Prominent legal figures Michael Kirby and Gillian Triggs have rallied against the nation's offshore detention of refugees, describing the policy is illegal and Kafkaesque.
Former president of the Australian Human Rights Commission Professor Triggs and former High Court judge Mr Kirby also hit back at immigration minister Peter Dutton's comments that lawyers who represent asylum seekers are "un-Australian".
The comments came as the pair were announced as patrons for the Refugee Advice and Casework Service at a fundraising event in Sydney on Wednesday night.
Mr Kirby took aim at both major parties' roles in creating the response to illegal boat arrivals and said 2015 marked a time when "we, a good nation, turned our back on many refugees and outsourced their handling".
"It's a story from Kafka, it makes your blood go cold," he said.
"That in this country, a government, officials can symbolise and a judiciary can authorise and allow such injustice to happen."
Professor Triggs echoed his words.
"We will look back on these days and say how did this ever happen?" she said.
"How did we do this to people to came to ask us for protection and support."
Mr Dutton accused lawyers representing asylum seekers of fighting against the national interest earlier this year, but on Wednesday he doubled down on the comments.
"I just say to any of the advocates and people running these political campaigns, you are prolonging the difficulties for people on Manus Island," he told the ABC.
Professor Triggs disagreed, describing the policy of off-shore detention as illegal and unconscionable.
"We will get through this phase of our political and legal history, we will move on," she said.
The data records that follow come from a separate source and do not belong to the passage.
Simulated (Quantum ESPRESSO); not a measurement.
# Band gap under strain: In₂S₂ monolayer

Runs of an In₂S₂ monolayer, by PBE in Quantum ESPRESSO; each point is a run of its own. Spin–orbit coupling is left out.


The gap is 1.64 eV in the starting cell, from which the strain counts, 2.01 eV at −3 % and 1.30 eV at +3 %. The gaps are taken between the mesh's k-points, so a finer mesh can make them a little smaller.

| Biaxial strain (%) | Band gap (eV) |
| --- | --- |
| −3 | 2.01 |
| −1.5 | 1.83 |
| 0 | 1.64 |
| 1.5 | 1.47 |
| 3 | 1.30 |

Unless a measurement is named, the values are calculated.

"It's un-Australian to deny (asylum seekers) the rights of protection when they meet the legal standards."
The two described Australia's approach to asylum seekers as akin to the treatment of Aboriginal people in decades past and urged fellow lawyers to lend their skills to RACS in the fight against the policies.
Mr Kirby recalled representing a group of law students - the Freedom Riders - who, in 1965, filed a case against a cinema in Walgett that refused Aboriginal patrons from sitting in the upstairs section.
"That's a sort of totem of why we're here, why we bother, why we engage with this issue," he said.
"(RACS lawyers) are the modern equivalent."